As the committee was concluding its deliberations, Schumer was among four pro-LGBT Democrats who urged Chairman Patrick Leahy, a Vermont Democrat, not to formally introduce either of two alternative amendments that would have allowed American citizens to bring their immigrant same-sex partners into the US on the same terms that opposite-sex spouses who are not citizens can gain permanent residency and a green card.
Binational couples’ advocates, failing to win Judiciary majority, must now find 60 votes
Though Schumer termed the obstacles facing gay and lesbian binational couples “rank discrimination,” he said moving either of Leahy’s amendments would have killed the bill.
Referring to the GOP members of the Gang of Eight with whom he negotiated the broad outlines of the immigration package –– which from the start omitted any reference to same-sex couples –– Schumer said that had the committee’s 10 Democrats (all of whom support marriage equality) forced majority approval of one of the pro-LGBT amendments, “the four Republicans would have been off the bill. Period.”
During committee deliberations, Democrats Dianne Feinstein of California, Dick Durbin of Illinois, and Al Franken of Minnesota echoed the political calculation that Schumer spelled out.
Leading advocates for same-sex couples hoping to stay together in the US, however, did not share that assessment.
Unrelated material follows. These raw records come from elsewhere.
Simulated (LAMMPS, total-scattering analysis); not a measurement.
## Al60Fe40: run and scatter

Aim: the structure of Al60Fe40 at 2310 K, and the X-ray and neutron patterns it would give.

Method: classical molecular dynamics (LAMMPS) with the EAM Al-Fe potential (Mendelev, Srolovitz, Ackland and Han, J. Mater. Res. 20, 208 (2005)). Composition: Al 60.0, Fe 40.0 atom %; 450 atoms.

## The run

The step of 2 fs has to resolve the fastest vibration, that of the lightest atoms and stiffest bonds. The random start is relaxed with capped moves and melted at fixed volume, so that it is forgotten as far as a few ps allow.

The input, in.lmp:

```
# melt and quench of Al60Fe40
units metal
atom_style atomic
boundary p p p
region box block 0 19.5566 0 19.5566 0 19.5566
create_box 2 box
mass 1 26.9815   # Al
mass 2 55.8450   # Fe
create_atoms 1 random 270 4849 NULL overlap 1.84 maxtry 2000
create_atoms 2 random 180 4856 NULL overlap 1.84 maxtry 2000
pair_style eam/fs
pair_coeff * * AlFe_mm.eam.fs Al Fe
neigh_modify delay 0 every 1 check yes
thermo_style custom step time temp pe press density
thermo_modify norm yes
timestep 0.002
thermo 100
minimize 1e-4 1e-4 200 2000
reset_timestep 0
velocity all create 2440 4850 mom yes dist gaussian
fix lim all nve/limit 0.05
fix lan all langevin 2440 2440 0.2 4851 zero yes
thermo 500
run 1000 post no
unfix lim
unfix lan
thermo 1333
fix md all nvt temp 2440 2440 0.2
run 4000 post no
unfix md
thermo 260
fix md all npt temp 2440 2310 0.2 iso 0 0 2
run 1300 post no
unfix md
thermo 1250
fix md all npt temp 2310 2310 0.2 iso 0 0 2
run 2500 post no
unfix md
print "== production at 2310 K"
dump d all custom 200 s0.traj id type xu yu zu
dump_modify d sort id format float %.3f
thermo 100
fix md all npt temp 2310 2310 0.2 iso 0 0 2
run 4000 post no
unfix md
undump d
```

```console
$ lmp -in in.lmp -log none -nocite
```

“Despite the leadership of Chairman Leahy, Judiciary Committee Democrats have caved to bullying by their Republican colleagues,” Rachel B. Tiven, executive director of the Immigration Equality Action Fund, which fights for the rights of LGBT immigrants, said in a written statement. “There should be shame on both sides of the political aisle today for lawmakers who worked to deny LGBT immigrant families a vote.”
Tiven’s group charged that the four Republicans in the Gang of Eight –– Arizona’s John McCain, South Carolina’s Lindsey Graham, Marco Rubio of Florida, and Jeff Flake of Arizona –– “sought to scapegoat LGBT families, promising to abandon immigration reform entirely if it was amended to include LGBT protections.”
Lavi Soloway, an immigration rights attorney and the founder and former executive director of Immigration Equality, said, “Republicans behaved like brazen schoolyard bullies, showing contempt for compromise and negotiation inherent to the legislative process… Shamefully, for months Democrats stood by while Republicans engaged in a relentless media campaign of anti-gay scapegoating, spreading the myth that LGBT inclusion was tantamount to a so-called ‘poison pill’ that would allegedly doom comprehensive immigration reform.”
When President Barack Obama released his framework for immigration reform on January 29 and included protections for gay and lesbian binational couples, Graham said, “Why don’t we just put legalized abortion in there and round it all out,” while McCain called the provision “a red flag.” As the committee wound up its deliberations, Graham warned Leahy that a same-sex couple amendment would derail reform efforts, saying, “You got me on immigration. You don’t have me on marriage.”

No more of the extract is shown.